Archive for May, 2010

On the use and abuse of AI

May 29th, 2010 | Category: Uncategorized

One of the most exciting realms of computer science, at least from my appreciation, is the bipolar field of artificial intelligence. Bipolar, I say, because of it’s tremendous ups and downs that seem to cycle like the seasons (not surprisingly, the times when the hype that surrounds the field fails to live up to its promise and a lack a funding derived thereof are called AI winters). During each new cycle, some models that were discarded as useless and naive in the previous iteration of innovation re-emerge in more mathematically sound incarnations that add the necessary rigor to produce meaningful results. One of the greatest example of this type of behavior is the story of the perceptron, a predictor function based on a simple threshold value that roughly models how a neuron reacts given some stimulus. The perceptron was heavily criticized in the late 60’s by the highly cited work of Marvin Minsky and it was more or less abandoned until the return of AI during the 90’s, when the concept of neural networks became formalized and empowered through the backpropagation learning techniques.

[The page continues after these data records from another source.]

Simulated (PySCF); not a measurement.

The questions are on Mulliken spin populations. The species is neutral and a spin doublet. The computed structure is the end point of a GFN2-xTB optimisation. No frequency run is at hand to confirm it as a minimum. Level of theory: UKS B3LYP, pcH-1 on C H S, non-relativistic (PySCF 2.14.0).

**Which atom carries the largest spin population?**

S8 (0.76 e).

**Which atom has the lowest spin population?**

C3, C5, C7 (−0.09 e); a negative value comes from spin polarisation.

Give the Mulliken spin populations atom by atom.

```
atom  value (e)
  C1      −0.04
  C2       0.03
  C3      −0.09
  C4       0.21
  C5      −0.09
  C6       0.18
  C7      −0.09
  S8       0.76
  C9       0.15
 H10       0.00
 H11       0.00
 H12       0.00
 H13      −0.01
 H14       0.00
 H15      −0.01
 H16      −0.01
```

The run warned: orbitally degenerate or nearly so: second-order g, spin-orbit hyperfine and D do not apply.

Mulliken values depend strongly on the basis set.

We are now living inside of one of those AI summers (the opposite of the AI winters), precisely when the field starts gathering the hype of what it is capable of doing. Like the resurrection of the perceptron, we are now experiencing the resurrection of deep network architectures. You see, quite a few years back, when neural networks were proven effective for some pretty neat tasks (such as recognizing your handwriting in your documents automatically), all kinds of research spawned around them. One of these threads of investigation was construction of multi-layered networks, that had enhanced capabilities as more layers were added (well, sort of, there are some technical issues that have something or other to do with “over-training” the network). However, as more layers were added, the complexity of the learning algorithm increased, to a point that it became unfeasible. Thus, deep architectures were forgotten for some time, until the recent advancements in deep belief networks have made them trendy once more.

Another characteristic of the cyclic nature of AI is the number of its applications in fields other than pure computer science. When there is a burst of innovation in AI, and AI is trendy enough, people all around science and engineering want to apply the new methods to their problem. Sadly, most of them fail (yep, most of them because they haven’t got the slightest clue as how the method truly works…this is in part because the innovation is so, well, new, that even the inventors of the method do not have a complete view of its limitations), but those that do succeed more often than not rebrand the method and make it a subfield of their field (OMG! This support vector machine method works really great on predicting climate changes, let’s change tweak it and say that we are doing, err, non-linear adaptive meteorology) and the credit to the original method is a bit lost in the trail of application. Both effects when combined take important credibility away from the AI folks, who are most of the time too occupied trying to make the toaster talk to them or teaching their car to park itself in dukes-of-hazard-fashion to even notice (until funding suddenly starts faltering, in which case the guy with the poetic toaster swears revenge, which leads to flying, MIG-equipped toasters and other crazy stuff).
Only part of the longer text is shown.